Mr. Melchoir concludes his study with some interesting observations on the legend as quoted below, pages 10-12.

Generally, the legend says that Willoughby Spit was formed in a severe hurricane overnight many years ago. Two relations of this legend merit further discussion here.

Several years ago, Louise Kyle (1954) wrote an article in a local newspaper on the effects of old hurricanes on Tidewater's shoreline. She credited the formations of Willoughby Spit to a severe hurricane in the Seventeenth Century. This was possibly the hurricane of 1667, which had been noted as severe. As Louisa Kyle related the story, Madam Willoughby, the wife of Thomas Willoughby, first noticed the spit. Supposedly, following a severe storm during the night, she looked from her window and saw a large sand spit where there was only water before. The Willoughby's then had to get a new royal land grant to cover this additional property.
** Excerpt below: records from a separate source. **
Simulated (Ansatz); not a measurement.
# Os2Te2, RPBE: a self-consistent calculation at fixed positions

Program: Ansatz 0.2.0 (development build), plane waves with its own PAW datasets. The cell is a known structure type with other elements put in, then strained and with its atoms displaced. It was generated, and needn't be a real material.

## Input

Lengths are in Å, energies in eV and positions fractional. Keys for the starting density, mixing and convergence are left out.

Mrs. Kyle illustrated her article with an undated, unsigned sketch map. The author has since found that in reality, this was a road map of the area done, circa 1781, by British Army Engineers. Upon closer examination of this map, one will see that what is listed as Willoughby and considered by Louisa Kyle as Willoughby Spit is actually a crude drawing of Willoughby's Point and that no spit exists.

The legend that she presented cannot be totally discredited. The large sand spit reportedly observed by Madam Willoughby that morning could quite possibly have been what was later called Willoughby Point and not what is now called Willoughby Spit. Charts of the area during the 1600's are scarce. Tindall's chart of 1608 does not show Willoughby's Point. As earlier mentioned, the detail was not good, and he possibly neglected to include this sand point. This is not likely for a map maker, however. More likely, the point did not exist at that time. It could have formed possibly in the mid 1600's, according to Mrs. Kyle's legend. As observed from the chart by I. Senex of 1719 and from Tiddeman's chart of 1737, Willoughby's Point was well formed and named. This would indicate that the formation of Willoughby's Point occurred between 1608 and 1719. It is not inconceivable that this point formed in a violent storm just as Willoughby Spit did.

The second legend was related to the author by Mr. Herbert Lapetina, who is seventy-one years old. He has been a life long resident of Ocean View. His parents before him were also Ocean View residents. Mr. Lapetina remembered, as a very young boy, an old Negro man who used to sell herbs to the Ocean View women. At the time, this man was very old, his hair was white, and his body was bent with age. Mr. Lapetina said that his mother enjoyed talking with this old man and listening to his tales of the olden days. She, in turn, repeated them again and again to her children. It seems that this old man was a son of a slave and was himself a slave until the Civil War. He was born in the Ocean View area, but he did not know when. He did admit though that he was well over a hundred years old. While this is not usual, it certainly is possible.

According to the old man's story, as a young child he played with two Indian boys in the Willoughby Point area. He recalled two rocks along the water's edge to which the Indian boys could jump, but he could not as he was too small to reach them.  The author has no way to tell what these rocks were or how large they were.  They could have been anything from limonite concretions to large fluvial cobbles to dumped ship's ballast.  to continue with the story, the old man recalled a violent storm.  Upon returning to where he and the two Indians played, he found that the rocks had been completely covered with a large sand spit that extended way into the bay.  If the old man was indeed over a hundred  years old when Mr. Lapetina was a lad of three or four, then he would have been a young boy very close to the time that Willoughby Spit was formed. Perhaps the old man's story is considerably more accurate than at first it would appear.